Moreover, these are not tired old brownfields stories. Neither tenement has previously been mined for gold.
Miners untroubled
IT seems our chaps are a bit more hardy than much of the global mining fraternity. After recent riots and deaths in the Guinean capital of Conakry, many of the global mining majors are withdrawing expatriate staff from the troubled West African nation.
Two juniors operating in Guinea are not only staying put, but each is planning to start drilling this week -- Lindian Resources (LIN) at its Dinguiraye platinum-nickel target and Burey Gold (BYR) at the Masounia gold project. Both deposits are more than 300km from Conakry and apparently not too troubled by the unrest.

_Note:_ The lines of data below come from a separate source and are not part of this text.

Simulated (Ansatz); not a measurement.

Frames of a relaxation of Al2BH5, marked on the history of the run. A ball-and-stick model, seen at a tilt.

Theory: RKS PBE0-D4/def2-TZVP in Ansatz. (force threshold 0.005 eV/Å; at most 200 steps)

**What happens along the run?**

We're assured that Lindian MD Greg Smith is not easily unnerved. He is in Guinea now, apparently driving around and getting through roadblocks with ease.
Good as gold
WITH its Friday close at 8.3c, EnviroGold (EVG) must be one of the lowest-priced emerging gold producers. Yes, but with a caveat. The company's first gold will come out of the Dominican Republic, but EVG has just released a technical report on two projects in Ecuador.
The report concludes that the company's plan to produce 100,000oz a year for 10 years is realistic. News of a million-ounce producer is always welcome, but Pure Speculation is a trifle toey because the Ecuadorian government has some form in giving foreign mining companies the run-around.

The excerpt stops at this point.